Julia Domínguez

Wolf Humanities Center Regional Fellow

20262027 Forum on Practice

Julia Domínguez

Professor of Spanish, Director of the Center for Global and Area Studies, Department of Languages, Literatures and Cultures

Julia Domínguez is Professor of Spanish at the University of Delaware. Her research explores the intersections of memory studies, early modern Hispanic literature, Renaissance science, and the history of knowledge, with particular attention to the arts of memory and their influence on literary, intellectual, and cultural production in early modern Spain and Latin America. She is the author of Quixotic Memories: Cervantes and the Culture of Memory in Early Modern Spain (University of Toronto Press, 2022) and the editor of Mental Libraries: The Reception of the Arts of Memory in Literature and Culture (Routledge, 2025), as well as Cervantes in Perspective (Iberoamericana/Vervuert, 2013). She serves as Chair of the MLA Executive Committee for the 16th- and 17th-Century Spanish and Iberian Drama Forum, serves on the Board of Directors of the American Association of Teachers of Spanish and Portuguese and Delaware Humanities, and is general co-editor of the University of Delaware Press's Early Modern Exchange series.

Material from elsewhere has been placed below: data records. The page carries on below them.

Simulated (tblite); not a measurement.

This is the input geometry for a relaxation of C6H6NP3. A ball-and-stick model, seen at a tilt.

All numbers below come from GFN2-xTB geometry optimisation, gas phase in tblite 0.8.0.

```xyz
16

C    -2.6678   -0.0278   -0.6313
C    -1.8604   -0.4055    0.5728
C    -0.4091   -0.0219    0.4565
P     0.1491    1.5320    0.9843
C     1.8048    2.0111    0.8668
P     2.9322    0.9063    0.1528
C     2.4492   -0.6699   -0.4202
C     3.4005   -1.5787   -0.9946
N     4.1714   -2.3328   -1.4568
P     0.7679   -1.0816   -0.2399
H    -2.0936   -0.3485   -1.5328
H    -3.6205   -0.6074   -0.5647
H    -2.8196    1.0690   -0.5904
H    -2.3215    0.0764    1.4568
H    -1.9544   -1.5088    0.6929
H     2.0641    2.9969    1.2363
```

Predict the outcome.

Practicing Memory: Mnemonic Marvels in the Early Modern Hispanic World

This project examines the art of memory as a practiced intellectual discipline in early modern Spain and Latin America. Professor Domínguez's book, Mnemonic Marvels: The Arts of Memory in Early Modern Spain and Latin America, argues that memory was not understood as passive recall but as a cultivated skill developed through visualization, spatial imagination, and repeated mental exercises. Known historically as ars memoriae, mnemonic training functioned as a cognitive technology used to organize knowledge, shape ethical and political instruction, guide spiritual contemplation, and structure literary creation. Through case studies that include Garcilaso de la Vega, early modern pedagogical manuals, Spanish mysticism, colonial mnemonic systems such as Diego Valadés’s hybrid visual alphabets, and Sor Juana Inés de la Cruz’s philosophical poetry, the project reveals how memory operated as a cultural practice embedded in systems of learning, governance, religion, and artistic production. By recovering these traditions of mnemonic training, the project contributes to broader discussions about the practices through which humans organize knowledge and create meaning.